Cod Almighty | Diary
What can the News Corporation teach us about news gathering?
10 February 2015
Ask no questions and we'll tell no lies, but Cod Almighty has come upon the transcript of a phone conversation that took place on Sunday. We won't go into details (our legal advisers insist) but both parties were called Paul. Key expressions occurring during the call were 'Cooke', 'Hockless', 'idle git', 'occasional good moments', 'messageboard stick', and 'say we should build the team around him'. There was a long stretch which is inaudible after that, and it was hard to tell if the two Pauls were laughing or crying. A heat-map analysis of the dialogue shows that the most important phrase used was 'get rid'.
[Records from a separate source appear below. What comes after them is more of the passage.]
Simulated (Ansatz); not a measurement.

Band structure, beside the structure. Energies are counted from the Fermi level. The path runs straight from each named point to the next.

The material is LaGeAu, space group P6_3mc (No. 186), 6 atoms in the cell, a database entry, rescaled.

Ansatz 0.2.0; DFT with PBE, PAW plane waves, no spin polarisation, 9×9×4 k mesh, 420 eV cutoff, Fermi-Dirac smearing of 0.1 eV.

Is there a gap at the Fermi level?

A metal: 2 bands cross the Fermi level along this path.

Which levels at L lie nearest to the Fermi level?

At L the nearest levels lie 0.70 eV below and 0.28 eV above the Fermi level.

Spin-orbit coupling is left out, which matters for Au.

In other news, yesterday it was anounced that Scott Neilson's contract at Grimsby has been terminated by mutual consent.
As the comic potential for Young's extending their sponsorship of the Mariners is pretty much exhausted, Middle-Aged Diary is going to revert to the GreatGYXI poll. You've already had team suggestions from Miss Guest Diary and All That and a Bag of Chips and Too Good to Go Down has marked your card for goalkeepers. It is of course, in the words of Keith Barret, a bit of fun. The chances of a workable, balanced team emerging from the vote are slim.
Three categories of players are potentially under-represented. Firstly, there are good players in unsuccessful teams. It so happens that there is a new CA article on the 1987-88 season which provides the prime example: Donal O'Riordan.
Then there is the kind of forward who is more a provider than a scorer. This is less of a problem for the Mariners as, whether by accident or design, we haven't been richly blessed with free-scoring strikers. When Clive Mendonca scored more than 20 goals in the relegation season of 1996-97, he was the first Town player to do since Jack Lewis in the mid-70s, another less than glorious period. From lack of choice, we are forced to consider the merits of players like Trevor Whymark, Garry Birtles, Tony Rees and Neil Woods.
Finally, there is the outshone midfield partner, the source of many a heated debate of the opposite kind to those which are generated about the likes of Scott Neilson. Instead of "why doesn't he play?", or "why isn't he played in his best position?", it's "why is he always in the team?". Go on, cast a vote for Bobby Mitchell or Stacy Coldicott. You know he'll have no chance of topping the vote, but think how smug you'll feel as you echo the words of George Kerr: "He's always the first name on the teamsheet."